Ms. Hesse ignored this reasoned analysis in commenting on the PNB presumption:

[I]n the wake of the Chicago School’s influence, antitrust commentators started to call into question the validity of this common-sense presumption, believing that economic theory showed that mergers tended to be beneficial or, if they resulted in harm, that harm was fleeting.  Those skeptics demanded more detailed proof of consumer harm in place of the presumption.  More recent economics studies, however, have given new life to the old presumption—in several ways.  First, we are learning more and more that mergers among substantial competitors tend to lead to higher prices.   Second, economists have been finding that mergers often fail to deliver on the gains their proponents sought to achieve. Taking these insights together, we should be skeptical of the claim that mergers among substantial competitors are beneficial.  The law – which builds this skepticism into it – provides an excellent tool for protecting competition from large, horizontal mergers.

Ms. Hesse’s discussion of the PNB presumption is problematic on several counts.  First, it cites one 2014 study that purports to find price increases following certain mergers in some oligopolistic industries as supporting the presumption, without acknowledging a key critique of that study – that it ignores efficiencies and potential gains in producer welfare (see here).  Second, it cites one 2001 study suggesting that financial performance may not be enhanced by some mergers while ignoring other studies to the contrary (see, for example, here and here).  Third, and most fundamentally, Ms. Hesse’s statement that “we should be skeptical of the claim that mergers among substantial competitors are beneficial” misses the point of antitrust enforcement entirely, and, in so doing, could be read as discouraging efficiency-seeking acquisitions.  It is not the role of antitrust enforcement to make merging parties prove that their proposed transaction will be beneficial – rather, enforcers must prove that a proposed transaction’s effect “may be substantially to lessen competition”, as stated in section 7 of the Clayton Act.  Requiring “proof” that a merger between competitors “will be beneficial” after the fact, in response to a negative presumption, strongly discourages potential efficiency-seeking consolidations, to the detriment of economic growth and welfare.  That was the case in the 1960s, and it could become so again today, if U.S. antitrust enforcers embark on a concerted campaign of touting the PNB presumption.  Relatedly, an efficient market for corporate control (involving the strong potential of acquisitions to achieve synergies or to correct management problems in badly-run targets) is chilled when a presumption blocks acquisitions absent a “proof” of future benefit, to the detriment of the economy.  Apart from these technical points, the PNB presumption in effect grants a government bureaucracy (exercising “the pretense of knowledge”) the right to condemn voluntary commercial transactions of a particular sort (horizontal mergers) that have not been shown to be harmful.  Such a grant of authority ignores the superior ability of information-seeking market participants to uncover and apply knowledge (as the late Friedrich Hayek might have pointed out) and is fundamentally at odds with the system of voluntary exchange that lies at the heart of a successful market economy.

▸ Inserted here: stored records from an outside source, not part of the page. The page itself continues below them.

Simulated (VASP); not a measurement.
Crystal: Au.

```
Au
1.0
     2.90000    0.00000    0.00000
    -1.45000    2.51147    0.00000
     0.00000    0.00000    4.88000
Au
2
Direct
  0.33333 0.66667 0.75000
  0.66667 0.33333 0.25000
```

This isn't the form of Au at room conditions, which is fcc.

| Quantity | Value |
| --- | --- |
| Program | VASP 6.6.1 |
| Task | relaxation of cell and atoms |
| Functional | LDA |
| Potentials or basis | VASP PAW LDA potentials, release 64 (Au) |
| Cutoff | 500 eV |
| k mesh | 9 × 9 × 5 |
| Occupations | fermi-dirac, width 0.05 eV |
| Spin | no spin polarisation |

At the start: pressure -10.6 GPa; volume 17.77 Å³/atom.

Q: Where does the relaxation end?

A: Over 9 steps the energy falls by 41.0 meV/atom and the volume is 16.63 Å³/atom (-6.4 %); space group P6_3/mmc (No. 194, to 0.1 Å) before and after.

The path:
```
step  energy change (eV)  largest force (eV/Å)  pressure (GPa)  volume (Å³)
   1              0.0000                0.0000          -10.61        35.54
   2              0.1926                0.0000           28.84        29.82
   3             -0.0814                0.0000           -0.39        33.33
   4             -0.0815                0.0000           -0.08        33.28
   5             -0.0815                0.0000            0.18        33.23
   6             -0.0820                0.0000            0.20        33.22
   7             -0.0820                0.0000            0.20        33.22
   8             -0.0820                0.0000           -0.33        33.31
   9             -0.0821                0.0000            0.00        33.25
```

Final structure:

Another highly problematic statement is Ms. Hesse’s discussion of the Federal Trade Commission’s (FTC) final 2010 Intel settlement:

The Federal Trade Commission’s case against Intel a decade later . . . shows how dominant firms can cut off the normal mechanisms of competition to maintain dominance.  In that case, the FTC alleged that Intel violated Section 5 of the FTC Act by maintaining its monopoly in central processing units (or CPUs) through a variety of payments and penalties (including loyalty or market-share discounts) to computer manufacturers to induce them not to purchase products from Intel’s rivals such as AMD and Via Technologies.   When a monopolist pays customers to disfavor its rivals and punishes those customers who nevertheless do business with a rival, that does not look like the monopolist is competing with its rivals on the merits of their products.  Because these actions served only to foreclose competition from rival producers of CPUs, these actions distorted the competitive process.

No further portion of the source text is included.